Many of the wealthiest families in American history, such as the Astors and the Trumps, built their wealth through real estate investing. There are numerous investment experts and articles upon articles pointing to real estate as building wealth more consistently than any other asset class. With real estate investments being more accessible than ever before, it’s time for you to consider incorporating real estate investment trusts into your client portfolios. Let’s take an in-depth look at REITs: types of REITs, benefits, risks and more.
As you can see in Figure 1, the composition of a household’s net worth often is anchored by real estate, whether in the middle class or ultra-rich. In Edward N. Wolff’s paper, “Household Wealth Trends in the United States, 1962 to 2016: Has Middle Class Wealth Recovered?”, the middle class’ primary source of wealth in 2016 was their primary residence (62%). The ultra-rich, on the other hand, have a much higher percentage of their wealth in business equity and other real estate (49%), while a small percentage of their wealth is in their primary residence (7.6%).
Through product innovation, gaining exposure to REITs has become a much more attainable and attractive option for the average investor. There have been significant advancements in mutual funds, exchange-traded funds and separately managed accounts (SMAs) that make REITs a realistic and viable consideration.
Below, we look at some of the different REIT investment vehicles, the benefits and risks to investing in them, and some of the top performing REIT managers found in the PSN SMA database.
Each type of investment vehicle has its own risks; for example, an accredited investor may gain exposure to REITs through a limited partnership that includes tax benefits, however, they are also illiquid. Conversely, a REIT mutual fund is liquid and allows average investors the ability to gain exposure to the asset class; however, they are exposed to market risk.
Additionally, REITs are not created equal, and it is important to understand the investment objective of each strategy. For example, some REITs may hold leisure properties like ski resorts, golf courses and hotels that may perform better during an economic expansion. Others may invest in commercial real estate like office buildings, warehouses and storage facilities, which might be able to withstand an economic slowdown better than other properties. Other REITs may invest in a combination of property and mortgages or loans.
The primary benefit to investing in REITs is the reliable high interest payments. REITs are required to pay out at least 90% of their taxable income to shareholders annually. With bond yields continuing to trend lower, the yield on REITs will become more attractive to income seekers. While 10-year Treasuries are yielding less than 1.60% and 30-year Treasury yields are at historic lows, the FTSE Nareit All Equity REITs index is yielding 3.69%.
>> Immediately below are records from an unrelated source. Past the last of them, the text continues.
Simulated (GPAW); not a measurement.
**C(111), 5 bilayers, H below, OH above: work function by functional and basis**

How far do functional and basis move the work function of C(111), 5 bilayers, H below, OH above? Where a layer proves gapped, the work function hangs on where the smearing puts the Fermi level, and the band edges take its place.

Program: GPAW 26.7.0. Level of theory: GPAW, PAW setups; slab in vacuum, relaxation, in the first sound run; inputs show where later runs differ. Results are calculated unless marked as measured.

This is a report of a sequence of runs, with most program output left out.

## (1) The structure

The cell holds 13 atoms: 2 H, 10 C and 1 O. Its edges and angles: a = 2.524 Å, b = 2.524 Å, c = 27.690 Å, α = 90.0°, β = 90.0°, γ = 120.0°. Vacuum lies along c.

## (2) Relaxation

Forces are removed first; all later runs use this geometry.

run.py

In addition to their consistent interest income, REITs are a good diversifier within client portfolios. As you can see in Figure 2, over the past 20 years, REITs have an average correlation of 0.23 to bonds (Bloomberg Barclays U.S. Aggregate index) and 0.57 to equities (S&P 500 index).
Despite the benefits, risks loom. The attractive yields and low correlations are primary reasons to include REITs in a client portfolio. However, it is important to consider the risk/return characteristics of the asset class. As you can see in Figure 3, REITs have experienced a higher return, but the risk has been considerably higher than the S&P 500 index over the past 20 years.
Also, REITs have held their own compared to the other major indexes (Figure 4) on an absolute return basis. In fact, REITs have outperformed the other major indexes eight of the past 19 full calendar years.
Thanks to product innovation that has made REITs more accessible to the average investor, there is a growing number of REIT strategies available to investors. Below are some of the strategies that made up the PSN Top Guns REIT Universe in the second quarter of 2019.
Incorporating REITs into client portfolios offers benefits, namely consistent interest payments during this low interest rate environment and diversification. But keep in mind that, as with any investment, there are risks that must be considered when incorporating REITs in client portfolios.
Is it time to ask yourself whether you’ve completed your client portfolios with REITs?